A few days ago, I learned of a survey being conducted by the Fairy Investigation Society, so if you wish to contribute to this study, you can do so here, either as a first-hand observer or as someone who knows someone else who has seen a fairy. The Fairy Investigation Society’s site looks very good, so I shall certainly be studying it again in the coming weeks and months, while I had originally intended to fill out a number of their forms myself. However, I’ve pondered the matter at some length and I’ve decided not to complete the surveys, so these are my reasons for abstaining.
I personally know at least four people in Britain who have seen these beings, because they volunteered the information and told me so themselves. I’ve discussed the subject of fairies with other people, including one world-famous landscape photographer and as a result, I’ve learned of the existence of many more people in Britain who would swear to having seen fairies, elves, gnomes, pixies or some other local variant.
For my part, I once spent the best part of a sunny afternoon watching as many as 12 of these beings and no, I wasn’t smoking dope, I hadn’t dropped acid, I wasn’t drunk, I wasn’t dreaming and I didn’t imagine it. I found it was easiest to see them from out of the corner of my eye, but they nonetheless had a physical reality because they appeared solid, if incredibly delicate, while I could also trace some of their movements by the way they bent the long grass while they wandered around me as I sat on a tree-trunk close to a slow stream.
In more recent times, I’ve seen what I could only describe as a giant on a hump-backed bridge, just yards away from where someone else had watched a gnome on the riverbank and in the same vicinity as where a truly monstrous ‘black dog’ had been seen. Fairies in Britain form the last great taboo as far as sightings of supernatural phenomena are concerned, because I get the impression that most people are happy to admit to having encountered ghosts, black dogs or even UFOs; the claim that someone has seen fairies, however, is likely to provoke sheer incredulity and guffaws of laughter, but a fear of ridicule is not the reason I’m not completing the aforementioned census.
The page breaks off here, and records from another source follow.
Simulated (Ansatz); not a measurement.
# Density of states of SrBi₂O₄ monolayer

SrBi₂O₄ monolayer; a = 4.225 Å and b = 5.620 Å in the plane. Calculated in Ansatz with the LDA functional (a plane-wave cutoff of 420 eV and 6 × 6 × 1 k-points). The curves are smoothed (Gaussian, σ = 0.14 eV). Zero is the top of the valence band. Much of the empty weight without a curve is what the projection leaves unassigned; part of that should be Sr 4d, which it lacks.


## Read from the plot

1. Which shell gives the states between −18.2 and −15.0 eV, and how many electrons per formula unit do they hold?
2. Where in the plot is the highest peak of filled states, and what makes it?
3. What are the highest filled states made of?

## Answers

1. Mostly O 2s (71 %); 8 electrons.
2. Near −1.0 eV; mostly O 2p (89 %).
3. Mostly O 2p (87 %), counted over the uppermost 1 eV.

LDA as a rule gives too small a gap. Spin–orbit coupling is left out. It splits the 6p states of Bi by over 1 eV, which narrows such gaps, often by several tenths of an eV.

Judging from everything I’ve read and everything I’ve personally experienced over the course of roughly five decades, Britain is full of ‘special places’ with auras ranging from a serene, supremely uplifting beauty to an almost tangible terror. Some of the places seem to be home to entities that are invisible to the human eye, such as the otherwise unremarkable woodland path in Everleigh where I encountered what I can only describe as a ghoul, but there are countless other special places where disembodied voices and ‘fairy music’ can be heard, as well as other locations where ghosts or other supernatural entities are seen. I have no idea what these entities are, although I’m certain there are many varieties or species of phantoms, but while I’m always interested in learning of rational explanations for these things, which are often fascinating in and of themselves, I regard them all as a source of wonderment rather than as a resource to be dissected, experimented upon, analysed and invariably dismissed.
The mission statement of the The Fairy Census tells us that it “is an attempt to gather, scientifically, the details of as many fairy sightings from the last century as possible…..” I’m sure this is a noble endeavour, but I have to admit that my skin crawls when I see a reference to scientific study and fairies in the same sentence. The supremely enlightened adherents of the new religion of Science will not so much as entertain the notion that a single one of these sightings are genuine, so I simply don’t see the point in spending 30 minutes or so filling in a form and thereby giving them yet more material to dismiss out of hand.
Whatever the true nature of these ‘things’ that so many of us have encountered, Britain is home to otherworldly creatures that I assume must have been a part of the living landscape for thousands of years. There are many animals such as foxes, badgers, hares, snakes, otters and birds of prey in our fields, woods and waterways that are actively demonised and harrassed by a large section of modern society, so I have no wish to play any part in adding fairies or black dogs to the woeful list of indigenous British creatures whose habitats are threatened by the continuing encroachment of civilisation.
The survey aims to measure contemporary attitudes to fairies, but I would imagine that most people either believe in them or else they don’t, although in all fairness I wouldn’t blame the legions of doubters for a moment for not crediting the existence of such astonishing entities until such time as they’ve seen them for themselves and even then, it’s hard to take in the evidence of one’s own eyes.
As for attitudes towards fairies, contemporary or otherwise, the most insightful observation I’ve ever read on the matter comes from Patrick Harpur in his excellent book Daimonic Reality. He noted with regard to supposed Golden Ages in belief in fairies that UFOs are always coming, coming – but never here, whereas fairies are always going, going – but never gone.
“Anno 1670, not far from Cirencester, was an apparition; being demanded whether a good spirit or bad? returned no answer, but disappeared with a curious perfume and most melodious twang. Mr W. Lilly believes it was a fairy.”
From Apparitions, 1696, by John Aubrey.